I Was Wrong to Sleep on JAX

2026-03-13 · jax , pytorch , training

I was slow to give JAX a fair shot.

Some of that was honest inertia. I had spent a lot of time in PyTorch, lived through the usual distributed training bruises, and built enough around FSDP that switching mental models sounded like a tax I did not need to pay.

Some of it was pride wearing a practical hat.

I am glad I got over it.

PyTorch still feels like home

PyTorch is where I learned to move fast with models. It is direct. It debugs well enough. The ecosystem is enormous. When something breaks at the edges, there is usually a GitHub issue, a forum thread, or somebody nearby who has already stepped on the same rake.

That matters in production. Familiar tools are not a weakness.

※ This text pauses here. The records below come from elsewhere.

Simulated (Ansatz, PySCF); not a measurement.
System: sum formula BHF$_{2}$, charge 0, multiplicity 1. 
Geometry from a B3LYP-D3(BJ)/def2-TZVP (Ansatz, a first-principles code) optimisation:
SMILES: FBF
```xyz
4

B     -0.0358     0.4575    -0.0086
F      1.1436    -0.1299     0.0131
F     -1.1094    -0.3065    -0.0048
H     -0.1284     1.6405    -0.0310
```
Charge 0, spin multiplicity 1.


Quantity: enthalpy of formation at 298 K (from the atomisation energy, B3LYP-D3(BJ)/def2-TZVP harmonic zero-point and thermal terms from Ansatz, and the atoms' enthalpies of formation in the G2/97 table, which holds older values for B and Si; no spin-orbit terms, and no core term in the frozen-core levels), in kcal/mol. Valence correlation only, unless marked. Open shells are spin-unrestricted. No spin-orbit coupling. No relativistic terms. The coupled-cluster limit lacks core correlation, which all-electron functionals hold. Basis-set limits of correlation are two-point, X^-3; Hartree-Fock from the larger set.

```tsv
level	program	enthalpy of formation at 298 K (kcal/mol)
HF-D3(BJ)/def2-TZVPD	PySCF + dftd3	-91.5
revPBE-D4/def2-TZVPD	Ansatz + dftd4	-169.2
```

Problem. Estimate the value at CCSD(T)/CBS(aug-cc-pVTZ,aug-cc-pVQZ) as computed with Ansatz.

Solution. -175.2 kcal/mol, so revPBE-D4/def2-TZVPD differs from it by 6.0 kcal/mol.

But familiarity can turn into a fence. You start judging other systems by how quickly they let you do the PyTorch-shaped thing you already had in mind.

That is not a fair test.

JAX makes the shape of computation harder to ignore

The thing I came to appreciate is that JAX forces more of the computation model into the open.

jit, vmap, pmap, pjit, and explicit arrays across devices can feel fussy at first. Then the fussy parts start paying rent. You are pushed to think about pure functions, shapes, compilation boundaries, and how data moves.

That is not free. Compilation surprises are real. Error messages can send you walking around the block. The ecosystem does not always hand you the same batteries PyTorch does.

Still, I like tools that make hidden costs visible. JAX does that.

The distributed story changed my mind

The part that made me stop being stubborn was distributed training.

With PyTorch and FSDP, I often feel like I am managing a powerful machine with a lot of knobs hidden behind curtains. It can work very well. It can also produce failure modes where you end up spelunking through wrapping policy, parameter sharding, optimizer state, and checkpoint behavior.

JAX did not make distributed training easy. Nothing worth running at scale is easy. But it made some of the layout and partitioning questions feel more explicit. More inspectable. Less like I was negotiating with a pile of implicit state.

That is worth something.

The rule I took from it

I am not interested in framework religion. That stuff is not worth a hill of beans when the run is failing and the GPUs are billing.

PyTorch is still a great tool. JAX is not magic. Both can cut you.

The lesson for me was simpler: if a tool makes the real constraints clearer, it deserves a fair trial. Even if it makes you slower for a week. Even if it pokes at your habits.

Sometimes the thing that feels like friction is the tool showing you where the system was already complicated.